If you, like me, have decided that this is a good time to start blogging, the next question is where should you host it? There are many choices, like Medium or Substack. GitHub Pages is a good choice for something simple, that you have full control of, that uses the Markdown format, and that you can easily quote code or write math formulas (like $E=mc^2$). The flip side is that you do need to be able to tinker to make this work well. The fact that you write in Markdown can also be both a feature and a bug.

Here’s how to use GitHub to manage multiple blogs with separate identities. I hope to get the tinkering part out of your way so you can focus on writing. By you, I also meant my future self.

TL;DR

After following the instructions here, you will get:

  • Free blog hosting service backed by GitHub Pages that supports the Markdown format, with good formatting support for code and ‘`math. ‘
  • Private repo where you can have your private unpublished drafts or other things. There is a folder representing all published posts, so when you are ready, copy the markdown file to that folder and run a script.
  • You can manage multiple blogs with different identities this way, but share a single private where you tinker. The private repo aspect is important for me, as I often update my draft several times before it’s ready to be published.

0/ Sketches of what we are doing

We want to create 1/ a private repo, where you can draft without prying eyes. 2/ a public repo to host your blog, from where GitHub manages hosting and publishing. And 3/ a script is used to publish the from your private repo to the public repo.

1/ Create a private repo for your private stuff

Nothing special, but if you are brand new, check out GitHub’s tutorial on it.

2/ Create a public GitHub repo for your blog

Note that to keep your authorship private, you must pay attention to using a GitHub account that is not easily traceable to your real identity. After that, create a public repo with the name following some rules. For example, for the account username, if you use username.github.io as the repo name, then the blog, when online, can be accessed with https://username.github.io. Pretty neat.

A single account username can have multiple blogs. Just that a single can be addressed as https://username.github.io. The others: https://username.github.io/reponame. There’s that.

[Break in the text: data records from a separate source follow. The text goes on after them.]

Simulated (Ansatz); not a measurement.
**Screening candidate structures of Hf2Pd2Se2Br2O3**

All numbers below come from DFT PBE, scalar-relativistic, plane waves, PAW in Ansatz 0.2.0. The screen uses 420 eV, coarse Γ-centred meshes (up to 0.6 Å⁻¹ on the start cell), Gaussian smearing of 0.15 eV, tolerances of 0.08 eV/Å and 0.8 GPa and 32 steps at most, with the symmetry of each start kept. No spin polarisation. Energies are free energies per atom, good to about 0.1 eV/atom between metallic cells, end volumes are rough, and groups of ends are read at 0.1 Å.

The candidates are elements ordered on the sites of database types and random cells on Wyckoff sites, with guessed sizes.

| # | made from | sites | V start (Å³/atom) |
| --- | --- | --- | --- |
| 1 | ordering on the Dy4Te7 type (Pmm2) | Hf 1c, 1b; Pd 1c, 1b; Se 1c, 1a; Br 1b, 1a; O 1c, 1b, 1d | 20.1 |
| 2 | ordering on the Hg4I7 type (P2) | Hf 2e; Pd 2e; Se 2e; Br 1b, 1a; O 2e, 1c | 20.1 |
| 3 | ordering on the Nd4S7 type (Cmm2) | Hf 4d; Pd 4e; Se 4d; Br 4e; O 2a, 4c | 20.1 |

Once you have your public repo set up, we will need to set up some bare-bone code and configurations that constitute your blog. The first step is to copy all the files from xianxu/minima to your public repo. Or you can just make a fork. You will then need to change the following:

  1. Update _config.yml to your liking. Mostly, the blog’s title and description and your contact information.
  2. Update _layout/base.html, and replace xianxu/minima with the public repo hosting your blog. That HTML script block is used to enable comments via utterances. If you don’t want comment functionality, you can remove that block and have a static blog.
  3. Try updating posts in the _posts directory or writing your first post. There are two examples there.

After that, commit and push to GitHub. Your blog should show up in https://username.github.io soon. You can check the status of it by checking the Repo > Settings (top bar) > Pages (left bar in Settings). If successful, you should see a message like “Your site is live at https://username.github.io”.

Locally, you can take a preview of what it looks like. You can use any Markdown viewer to read the formatted Markdown file. I use glow.

You can use bundle exec jekyll serve to start a static website locally so you can see the effect of your changes. Before that, you need to run bundle install to ensure necessary local dependencies are installed.

3/ Using a private repo as a staging area

OK, so by now, you have a blog website up. If you want to hide some part of the blog from the public, let’s say during writing, you can pick any private repo and create a folder with the following structures.

blogs/
  username.github.io/
    publish.sh
    _posts/
      2025-01-01-your-post.markdown
      ...
    draft/
  another_blog/
    ...

I hope the structure is self-explanatory. Basically, private repo is private, and we use a script to publish what’s in _posts, to pre-configured (in the script) public GitHub destinations.

And the publish.sh looks like the following. It basically fetches the public repo and overrides the _posts folder with what’s currently in the private repo’s \_post folder. Easy enough! When I want to actually publish, I copy from the file from the draft/ directory to the _posts directory in my private repo and run ./publish.sh.

All you need to do is to replace USERNAME and USEREMAIL. Do read the script in full, though, and pay attention to what it is doing.

#!/bin/bash

# Set repo names
PUBLIC_REPO="git@github.com:USERNAME/USERNAME.github.io.git"
CLONE_DIR="blog_sync_temp"

# Remove any existing directory
rm -rf $CLONE_DIR

# Clone the public repo
git clone --depth=1 $PUBLIC_REPO $CLONE_DIR

# Copy only _posts/ from private repo
rsync -av --delete _posts/ $CLONE_DIR/_posts/

# Commit and push changes
cd $CLONE_DIR

git config user.name "USERNAME"
git config user.email "USEREMAIL"

git add _posts/
git commit -m "Sync latest _posts from private repo" || echo "No changes to commit"
git push origin main

# Cleanup
cd ..
rm -rf $CLONE_DIR

echo "Sync complete!"

4/ And One More Thing: Keep Things Private

To really keep things private, you will need to make sure your identity used for your secret yet public blog is not traced back to your real identity or your private repo. At least not easily traceable. To do that, here is something to think about:

  1. Use a new email address.
  2. Use a new GitHub account.
  3. Generate PAT, not using SSH to clone, as PAT token can be stored locally in your machine, yet SSH keys need to be uploaded to your public blog repo.
  4. Check the publish.sh script to make sure it does not pick up from global git settings that might reveal your identity.